As George Oliphant followed the plight of Ukrainians fleeing to Poland after the Russian invasion of their homeland earlier this year, he felt compelled to do something.

“I just felt helpless,” said Oliphant, who had employed a Polish au pair and who had traveled to Poland. “I told my wife, ‘I’ve got to go to Ukraine. I’ve got to do something. I’ve got to help these people.’”

His wife, Zoe, quickly reminded him that he had four children and a home in Montclair. “You’re not going to Ukraine,” she said.

But a short time later, Zoe Oliphant, who works in real estate, heard about a Montclair family that was preparing to welcome four Ukrainian relatives into their home. That was something she knew her husband could help with.

As executive producer and host of the home improvement TV program “George to the Rescue,” George Oliphant has provided home renovations for many families. He understood that adding four people to a household would require major adjustments to the home. 

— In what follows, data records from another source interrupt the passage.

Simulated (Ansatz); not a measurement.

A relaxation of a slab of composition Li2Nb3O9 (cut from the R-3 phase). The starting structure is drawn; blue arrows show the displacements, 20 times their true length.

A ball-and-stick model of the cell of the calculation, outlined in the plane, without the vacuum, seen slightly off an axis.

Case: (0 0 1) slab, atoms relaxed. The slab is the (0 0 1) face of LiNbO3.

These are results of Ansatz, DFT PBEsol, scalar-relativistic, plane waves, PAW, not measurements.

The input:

So he reached out to the family to offer assistance. The results can be seen in the Daytime Emmy-winning show’s 150th episode, which begins airing on WNBC and Peacock on Saturday, Oct. 1.

A Ukrainian refugee family got help from "George to the Rescue" so they could resettle in Montclair. (COURTESY OF GEORGE TO THE RESCUE)
A Ukrainian refugee family got help from "George to the Rescue" so they could resettle in Montclair. (COURTESY OF GEORGE TO THE RESCUE)

Since 2010, “George to the Rescue” has brought together volunteer contractors and designers to take on challenging home improvement projects for people who are facing personal challenges in their lives. The show began as a segment on the LXTV program “Open House” in 2009. 

The segments were popular, and Oliphant was given the opportunity to do two special episodes of “Open House” devoted to rescues. Those episodes served as the pilots, and “George to the Rescue” got a six-episode run.

From the beginning, Oliphant wanted to do more than just fix things. His approach: “Let's do meaningful projects for people who need them, for people who would never ask for these things. Let's find those civil servants in our community, the teachers, the nurses, the fire and police officers, the military personnel, those people who every day are out there serving us, but in the nature of their job would never ask for help.”

Oliphant is quick to give credit to his television production team and the contractors and designers who volunteer for the rescues. 

“I'm just a conduit,” he said. “The way I like to refer to myself is the one who puts the people together. But it takes all these people, their connections and obviously their skills to pull off these rescues.” 

Sometimes they find unexpected problems, but they go ahead and fix them. In some instances, he said, the team has gone back to the home after the reveal to take care of some matters. In one case, a basement flooded after it was redone by the show. So the team returned to waterproof the exterior of the house, even though that would not be included in the episode. “We didn't want to leave the family in a situation where they couldn’t use the new space,” Oliphant said.

“We have a have a very high bar, and we’ve stuck to that,” he said. “You go back to any rescue we've done over the last 13 years — yes, there's going to be wear and tear because it is a house — but there’s nothing glaring or out of whack. We take a lot of pride in everything we do. It’s like a mantra I have: Yes, it’s a TV show, but it somebody’s house. When we leave, they live here.”

Feelings about home and Montclair run deep for Oliphant. His great-grandfather moved to Montclair in 1912 with his then 7-year-old daughter, Oliphant’s grandmother. She lived her entire life in Montclair and met Oliphant’s grandfather, a Scotsman living in New York who had come to Montclair to play squash.

“It was love at first sight,” Oliphant said. Eighty years ago the couple bought a house on Ingleside Road, the same house where Oliphant and his wife are raising their family.

Although Oliphant did not grow up in Montclair — he was born in Philadelphia and grew up in Steamboat Springs, Colorado — his father encouraged him to move to the New York area after he graduated from the University of Colorado with a film and theater major.

“My dad had told me to ‘Go East’ and to find my fame and fortune and in the bright lights of Broadway,” he said.

His father had an additional motive. Oliphant’s grandmother had died, and his father couldn’t bear to sell the house. So he wanted his son to do some maintenance and repair work on it. “It was a much bigger endeavor than I was ready for at 24 years old,” he said.

For a while Oliphant lived in New York, but in 2009 he moved to the family home. And between episodes of his TV show he continues with home improvement projects there.

The 150th episode is especially meaningful for Oliphant. “We are humbled to have been able to do what we love — change lives for the better — for more than 150 episodes,” he said. “This season highlights many extraordinary stories of resilience and hope. 

“I’m especially proud of the work we did to help a local family welcome their displaced Ukrainian relatives into their home. We’re always motivated and ready to roll up our sleeves to uplift the lives of those in our community, but this project felt even more significant.”